Summer work on a chalk stream sees the trout fishing season in full swing, and there is grass and weed to be cut. Chalk streams are unique rivers that receive the bulk of their replenishment from groundwater. Scrape the soil from the hills that form the valley and you would find bright white chalk that absorbs rainwater and releases it slowly into the river via springs. There is much less direct run-off after rain than non-chalk rivers, and this delay in the water entering the river means that they do not flash flood.
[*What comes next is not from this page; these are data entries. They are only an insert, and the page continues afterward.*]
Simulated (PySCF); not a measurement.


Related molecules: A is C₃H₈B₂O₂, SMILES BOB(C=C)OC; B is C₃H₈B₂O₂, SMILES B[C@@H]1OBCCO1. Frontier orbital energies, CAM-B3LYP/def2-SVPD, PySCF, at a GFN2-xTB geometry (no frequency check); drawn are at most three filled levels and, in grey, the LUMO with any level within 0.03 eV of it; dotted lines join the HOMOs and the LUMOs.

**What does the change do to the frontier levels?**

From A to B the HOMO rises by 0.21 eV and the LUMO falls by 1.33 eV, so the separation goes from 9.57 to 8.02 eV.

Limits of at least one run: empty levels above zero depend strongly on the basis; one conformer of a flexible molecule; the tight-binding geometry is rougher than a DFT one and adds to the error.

Their benign temperament has resulted in them being managed by humans for hundreds of years, to work mills or deliberately allowing them to flood to warm up pasture, thus providing early grazing. They are what they are today because of the way that we have managed them for centuries. Weed cutting has always been an important part of the summer management on chalk streams. A chalk stream is an incredibly productive habitat and weed can grow at a remarkable rate. Weed is a vital part of the habitat, playing host to a rich variety of invertebrates as well as providing cover for fish from predators. It can also be useful in helping control water levels. Cutting back weed in October can drop the water level in a chalk stream by up to 10 inches. During the summer, however, weed can only be cut on designated dates. Large rafts of cut weed heading downstream disrupt sight fishing for trout, but if all keepers cut at the same time the disruption is minimised.
I still cut the weed with a scythe, although some keepers prefer mechanical methods. I face downstream and cut with the water, sharpening the blade every half an hour or so as contact with the gravel and flint riverbed can take the edge off a blade. If there is plenty of water the weed is cut hard. If the there is a dearth of water, weed is cut in a way to hold water up, with bars of weed left to span the river.
The chalk streams are a unique aquatic environment, and there aren't very many of them. Eighty per cent of the chalk streams on earth are in the UK , most of them in the increasingly populated south-east. More hard surfaces are being created in the region, reducing the amount of water soaking into the ground to replenish aquifers. A burgeoning population rely on the groundwater resource for 70 per cent of their supply. The region doesn't receive the rainfall that it once did, and I haven't cut weed in summer with an eye to reducing the water level for some years. The groundwater resource that feeds the chalk streams and the kitchen taps of the region is under immense pressure. The way that we use it is increasingly unsustainable. We therefore need to become more 'water wise' if these chalk rivers are not going to be impacted.